To Abate or not to Abate, that is the question
National Statistics released on April 14, 2023 shows 34.4% less real estate transactions in March 2023 than historically strong March 2022. There is no doubt about it, the real estate market is in the downward trend. But what happens to the buyers or the sellers who become victims of the downward market.
During the real estate hot market where multiple offers on any home were a given, the buyer had to put their best foot forward. Meaning that the buyer had to present the best possible offer to even be considered as a contender in the bidding war that often followed. Best offer usually meant no condition on financing, no inspection, and thousands of dollars over asking price. Once the offer was accepted, the buyers felt a sense of euphoria that their long search, after many rejected offers, to find their “perfect” home was finally over. However, somewhere between signing the Agreement of Purchase and Sale and the closing date, the market conditions changed, and they changed quickly and for the worse.
Financial institutions changed their lending criteria, hiked interest rates and stress test requirements. Therefore, buyers whose offer was unconditional, had difficulties obtaining mortgage financing. Lower property values meant lower appraisals for the bank. Buyers were facing real possibility of defaulting.

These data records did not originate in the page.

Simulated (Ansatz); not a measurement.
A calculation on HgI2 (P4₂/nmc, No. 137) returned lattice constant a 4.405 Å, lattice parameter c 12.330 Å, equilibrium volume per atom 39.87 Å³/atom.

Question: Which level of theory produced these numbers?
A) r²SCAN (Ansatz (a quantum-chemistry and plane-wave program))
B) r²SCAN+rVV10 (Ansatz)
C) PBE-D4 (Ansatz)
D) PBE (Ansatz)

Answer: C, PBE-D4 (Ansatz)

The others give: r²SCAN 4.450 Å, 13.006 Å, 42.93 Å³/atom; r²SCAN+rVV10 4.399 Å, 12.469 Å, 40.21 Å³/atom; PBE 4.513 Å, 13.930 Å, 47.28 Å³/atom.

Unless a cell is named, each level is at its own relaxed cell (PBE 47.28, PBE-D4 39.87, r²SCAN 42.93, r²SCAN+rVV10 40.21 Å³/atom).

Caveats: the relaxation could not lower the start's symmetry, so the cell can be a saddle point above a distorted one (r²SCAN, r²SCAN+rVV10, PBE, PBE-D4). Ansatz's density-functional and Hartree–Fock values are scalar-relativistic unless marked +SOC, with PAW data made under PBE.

Many buyers were under the impression that the only thing on the line was their deposit funds, paid at the time of offer acceptance. But this is simply not true. Assessment of damages is far greater than that.
The general rule at common law is that the innocent party should be placed on the same position as if the contact had been performed. That generally requires that the damages be assessed at the date of the breach, usually the closing date.
The seller who managed the sell their property at the peak of the market may be counting their blessings, but if the purchaser does not close the transaction, what are the sellers’ options?
Once the buyer defaults and unable to close, the seller would re-list the property for sale and continue to pay for their mortgage, insurance and property taxes until the new sale transaction closes. If the seller sells the property for less than the initial failed contract, the buyer will be responsible for the difference between the two contact prices. The defaulting buyer would also be responsible for carrying cost, ie. mortgage payments, insurance costs, property taxes, real estate fees. All these costs could add up to hundreds of thousands of dollars.
However, there are instances where the defaulting buyers can come up with some but not all the funds to close the transaction. The buyers must provide a lower price appraisal, copy of a mortgage commitment, and show their additional down payment amount. The difference may not be hundreds of thousands of dollars but thousands. The seller is faced with a real dilemma whether to abate or reduce the sale price and accept the lower purchase price for the house and close the deal or commence a lawsuit against the defaulting buyer to recoup their losses.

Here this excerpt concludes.